David Betz · 2011-03-23 03:49

RossH wrote: »

Hi Dr_A,

I thought David would answer this question, so I didn't.

Yes, xbasic runs on the DracBlade using the same caching driver as the C3. It is slightly faster than on the C3 - say 5s rather than 6s or 7s to run David's test program.

I don't think David would regard that as a really significant speed up.

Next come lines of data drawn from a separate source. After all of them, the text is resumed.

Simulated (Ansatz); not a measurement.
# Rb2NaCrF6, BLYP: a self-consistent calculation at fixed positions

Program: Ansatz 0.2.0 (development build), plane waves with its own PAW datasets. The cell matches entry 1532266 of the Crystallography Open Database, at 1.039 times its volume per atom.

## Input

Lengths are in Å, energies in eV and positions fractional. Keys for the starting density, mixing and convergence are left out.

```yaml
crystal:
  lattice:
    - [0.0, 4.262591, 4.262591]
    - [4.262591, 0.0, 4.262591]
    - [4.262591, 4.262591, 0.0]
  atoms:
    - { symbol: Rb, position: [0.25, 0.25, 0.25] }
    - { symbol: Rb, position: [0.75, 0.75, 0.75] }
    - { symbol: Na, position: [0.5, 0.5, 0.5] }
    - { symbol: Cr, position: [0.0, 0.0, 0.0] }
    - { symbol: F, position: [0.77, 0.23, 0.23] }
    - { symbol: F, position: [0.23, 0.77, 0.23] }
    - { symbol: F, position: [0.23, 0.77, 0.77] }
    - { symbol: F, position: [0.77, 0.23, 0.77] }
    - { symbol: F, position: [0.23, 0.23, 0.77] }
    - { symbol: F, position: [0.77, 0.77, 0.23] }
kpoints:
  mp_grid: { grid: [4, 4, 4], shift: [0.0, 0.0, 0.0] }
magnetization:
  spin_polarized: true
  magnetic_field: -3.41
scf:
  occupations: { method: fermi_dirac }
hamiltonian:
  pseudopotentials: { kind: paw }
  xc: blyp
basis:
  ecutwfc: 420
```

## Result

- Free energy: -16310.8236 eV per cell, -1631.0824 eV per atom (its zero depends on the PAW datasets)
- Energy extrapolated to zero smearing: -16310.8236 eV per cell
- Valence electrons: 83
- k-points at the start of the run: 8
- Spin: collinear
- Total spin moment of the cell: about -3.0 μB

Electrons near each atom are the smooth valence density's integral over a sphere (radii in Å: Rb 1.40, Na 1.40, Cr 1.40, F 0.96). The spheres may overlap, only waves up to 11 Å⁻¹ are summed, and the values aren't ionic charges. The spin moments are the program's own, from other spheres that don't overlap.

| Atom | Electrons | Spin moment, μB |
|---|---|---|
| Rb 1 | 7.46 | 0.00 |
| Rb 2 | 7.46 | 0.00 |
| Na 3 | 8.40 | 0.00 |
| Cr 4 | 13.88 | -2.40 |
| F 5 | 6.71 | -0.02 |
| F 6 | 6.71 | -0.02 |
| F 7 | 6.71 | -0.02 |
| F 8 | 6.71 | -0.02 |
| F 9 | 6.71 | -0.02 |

However, just out of interest, I also tried it on the RamBlade and it runs in about 1.5s - this is partly due to the faster XMM RAM on the RamBlade (I think it is the fastest platform in that respect) and also because the RamBlade clock speed is 100Mz instead of 80Mhz. I wonder if David would consider that fast enough for his purposes?

Ross.

Sorry I didn't post my reply in here. I was trying not to hijack your thread to discuss xbasic. I guess I should try the RamBlade. I've had one for a long time but have never done anything with it. I guess I stopped when I discovered that you couldn't use the standard pin 31/30 serial I/O. How do you have your RamBlade configured?

Thanks,
David

RossH · 2011-03-23 04:10

David Betz wrote: »

Sorry I didn't post my reply in here. I was trying not to hijack your thread to discuss xbasic. I guess I should try the RamBlade. I've had one for a long time but have never done anything with it. I guess I stopped when I discovered that you couldn't use the standard pin 31/30 serial I/O. How do you have your RamBlade configured?

Thanks,
David

Just with the SRAM and SD Card. I just use the normal PropPlug for comms. As shown on the diagram below, you plug it onto the middle 4 pins for programming the EEPROM, and the bottom 4 pins for terminal I/O (and use Catalyst to load programs off the SD Card).

Ross.

David Betz · 2011-03-23 04:14

Thanks Ross! I'll have to try that setup. I guess I was put off a bit by the fact that I would have to reconnect the serial interface to reprogram the card. It makes development a bit of a pain. I wonder why he used the high numbered pins for his SRAM interface?

RossH · 2011-03-23 04:31

David Betz wrote: »

Thanks Ross! I'll have to try that setup. I guess I was put off a bit by the fact that I would have to reconnect the serial interface to reprogram the card. It makes development a bit of a pain. I wonder why he used the high numbered pins for his SRAM interface?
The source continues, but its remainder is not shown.